Account Abstraction 101
This is my first article on Account Abstraction, so I will keep things basic and general. Later on we will get to implementing AA in the real world.
Acccount Abstraction (AA) is a novel way of managing user accounts on the Blockchain.
Currently, there are two types of accounts: Smart Contracts and EOAs, Externally Owned Accounts.
With Smart Contracts, we can do many interesting things because they can execute logic.
With EOAs, not so much. They can only sign messages and send transactions.
The purpose of AA is to provide “Smart Wallets” where we have EOAs coupled with a Smart Contract that does most of the work for that EOA. This allows developers to improve the User Experience 100x because they can hide almost all complexities of the blockchain behind AA.
We can allow end users to interact with the blockchain without sending transactions, worrying about gas costs, or losing their secret phrase. To make things even more interesting, all of the above has been implemented without any changes to the core Ethereum protocol. Meaning that EOAs and Smart Contracts are still the only two types of accounts. AA is completely on top, so all security and decentralization properties are preserved, which is double awesome.
For this to work, however, multiple new processes and actors are involved. Because someone needs to pay for gas, send the transactions, and verify that the user can interact with their given “Smart Wallet”.

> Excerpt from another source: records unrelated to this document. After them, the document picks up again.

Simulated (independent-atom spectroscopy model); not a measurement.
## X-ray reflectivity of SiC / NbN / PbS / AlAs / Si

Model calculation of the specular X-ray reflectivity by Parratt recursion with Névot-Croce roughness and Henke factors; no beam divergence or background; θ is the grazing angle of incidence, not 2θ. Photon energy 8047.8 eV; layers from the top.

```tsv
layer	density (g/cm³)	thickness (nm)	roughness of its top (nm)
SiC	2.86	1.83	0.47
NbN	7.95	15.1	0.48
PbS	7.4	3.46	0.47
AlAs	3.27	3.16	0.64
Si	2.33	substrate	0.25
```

This is all documented in EIP-4337, one of the most complex EIPs of all time. But here, I’m going to explain things in a simple manner and big picture only.
Benefits of Account Abstraction
Implementing AA will have massive impact on the end user experience, especially for new-comers. That is why people are talking about AA as something that could onboard the next 1 billion users to Blockchain. Here are some of the coolest things that can be done with AA.
- Gas Sponsoring – as an app developer, you can pay for gas for your users, so they don’t need to acquire tokens before trying out your dApp.
- Social recovery – recovering your funds from your wallet from another trusted account.
- Transaction batching – Batching approvals and transfers in one transaction greatly simplify interaction with many DeFi protocols.
- Session keys – grant limited permission for another account to perform transfers on your behalf. Useful for subscriptions etc.
Two main AA innovations
There are two main requirements that lead to the creation of the AA system.
Moving from simple Wallets to Smart Wallet Contracts
If we want to provide Social Recovery or Session keys or to automate payments, then we must have some logic running alongside our wallet, so a Smart Contract is required.
With AA accounts, all funds are stored in the Smart Wallet but the user still has their own private key that they use to control their Smart Wallet.
User Operations
If we want to provide seamless blockchain experiences, we cannot have the end user signing transactions every 2 minutes.
A User Operation simply describes the transaction that needs to be executed. For example: “Swap 3 ETH for DAI on Uniswap”. Then this User Op will be executed by the AA system. Let’s see what this AA system consists of.
How Account Abstraction Works
End User creates User Operation
The user creates User Operations by signing messages with his private key that get sent to the User Operations mempool. With AA there is a new mempool just for User Operations, just like the mempool for real transactions.
Bundler
From the User Ops mempool, a Bundler (or executor) picks it up, creates the actual transaction and executes it. But at this point we want the user operation to be run from the users Smart Wallet because that’s where the user keeps their funds, that’s the actual wallet.
So the Bundler picks a User Operation and calls handleOp(UserOperation) on the users Smart Wallet.
But there are some trust issues for the Bundler, it needs to trust the user’s Smart Wallet to give him a reward for executing the transaction and paying for gas.
Entry Point Contract
To address the trust issue, the bundler interacts with an Entry Point contract. This is a singleton contract and there exists only one official entry point contract per chain. The Entry Point contract is verified and audited and the Bundler trust that it will get him the reward.
The Entry Point contract performs validation of the User Operation and the Smart Wallet, it checks that the corresponding transaction will go through and that the wallet has enough ETH to pay the bundler.
Then it’s also responsible for executing the User Op from the Smart Wallet.
Paymasters
Paymasters are actors that can pay for gas on behalf of users. If you have a dApp that you want people to try for free, you can set up a Paymaster that pays for gas for interactions with your smart contracts.
Yes, we are adding another complication to the AA setup, but it is well worth it, there are many interesting things Paymasters can do.
- Sponsoring only the first 5 transactions per user.
- Sponsoring a maximum of 100 transactions per minute.
- Allowing users to pay you in stablecoins for sponsoring their transactions.
Factories
But how will these Smart Wallets get on the blockchain in the first place. One way is for users or someone else to deploy them any time a new Smart Wallet is created. But a more efficient way is to have a factory that holds the bytecode of a contract and can just redeploy new Smart Wallets without breaking a sweat.
In fact, it is possible to send funds to Smart Wallets before they even are deployed, because deployment happens with the new CREATE 2 opcode where we know the address of the contract even before it’s been created. So in reality, the first time a user wants to interact with their own Smart Wallet, the wallet might get deployed right at that moment, I think it was the Entry Point contract that calls upon Factories to deploy/instantiate new Smart Wallets at the time of their first interaction.